The combination of Aslan's immediate display of offense and his line "a Muslim scholar's right to write about Jesus" set the stage for all sorts of pointless bloviation about Green's questioning his right to write a book about Jesus. Not only do I think this misses the mark, I think it would be going way past the facts to claim that Green questioned the propriety (which is another thing entirely) of his writing this book. Despite his many repetitions of his credentials, he was not questioned on his qualifications for writing the book (but many have naturally questioned it since the interview).
But Aslan displayed from the beginning of the interview his awareness of what he was actually being asked. He was being asked about his motivation in writing the book, and immediately hid behind his credentials and his "job," as though his qualifications entailed objectivity, and avoided the very explanation that frames his entire book.
He has elsewhere admitted that he wrote the book with a very strong personal, ideological bias. It had nothing to do with his "job" as either a professor of creative writing or as visiting professor of contemporary religious issues. (The "job" he had in mind was apparently not his paid job as professor, but his calling, as he sees it, as a public intellectual.) As he states in his book, it had everything to do with his conversion into being a follower of a 2000-year-old political radical. He had an ideological bias, and it inspires, informs, and permeates his book.
Why would he, being a Muslim, write a book about Jesus? It's really very simple. When academic intellectuals in college made him realize his beloved Bible was a bunch of faerie tales, Aslan realized long ago that the materialism of Marx was much more relevant than some fictitious "old man in the sky." Any mysticism he embraces now sees as much divinity in a chair as in a human being. But his activism is informed by collectivist materialism without any apparent transcendent vision except as a narrative gloss. And it is convenient that "faith" in his jargon is always inexpressible, because even though he claims to be a polyglot in the symbolic languages of the transcendent (i.e. religions) he seems incapable of expressing a transcendent reality in any one of them. Whether or not he is serious about Sufism, mysticism seems to be the perfect mask for someone who sees a personal relationship with Transcendent Reality as a poor (sham) substitute for rationalism.

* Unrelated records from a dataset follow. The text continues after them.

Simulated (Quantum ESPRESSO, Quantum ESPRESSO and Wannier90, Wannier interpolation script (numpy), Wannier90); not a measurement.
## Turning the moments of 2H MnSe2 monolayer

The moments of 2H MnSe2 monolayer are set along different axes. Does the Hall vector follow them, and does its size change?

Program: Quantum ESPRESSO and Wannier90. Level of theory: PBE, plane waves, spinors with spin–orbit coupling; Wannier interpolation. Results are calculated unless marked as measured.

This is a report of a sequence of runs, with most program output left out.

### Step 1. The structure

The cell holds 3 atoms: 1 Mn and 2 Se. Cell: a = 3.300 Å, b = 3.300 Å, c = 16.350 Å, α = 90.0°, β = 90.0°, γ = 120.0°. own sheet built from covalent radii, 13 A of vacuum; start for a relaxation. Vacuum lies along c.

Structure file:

Lauren Green was ill-prepared for Aslan. The agreement between Aslan's Jesus and Islam's Jesus is somewhat coincidental. The mere humanity of Islam's Jesus (the point of Islam's "radical unity of God") suits the materialism of Aslan's Jesus, but the materialism is metaphysically prior. Lauren Green depended too heavily on Dickerson's review of Zealot, and didn't read that review closely enough. Dickerson took issue with how he saw Zealot being promoted, and Green assumed this was how Aslan was presenting his book. She needed to have done her homework. Green and Dickerson took Reza at his word that he was a Muslim. But to Reza, one is a Muslim simply if one identifies as such. How do you engage a professed Muslim who is without Muslim beliefs, when his beliefs and actions are dictated by another Weltanschauung entirely? Yet Reza ultimately vindicated Green's point about "disclosure" by evading disclosure of his anti-capitalist agenda.
Green fumbled the ball. She could have consulted with several historians and theologians. That might have required waiting a few weeks, but I think it would have paid off. It was a ridiculous interview. But ultimately, not because of Lauren Green.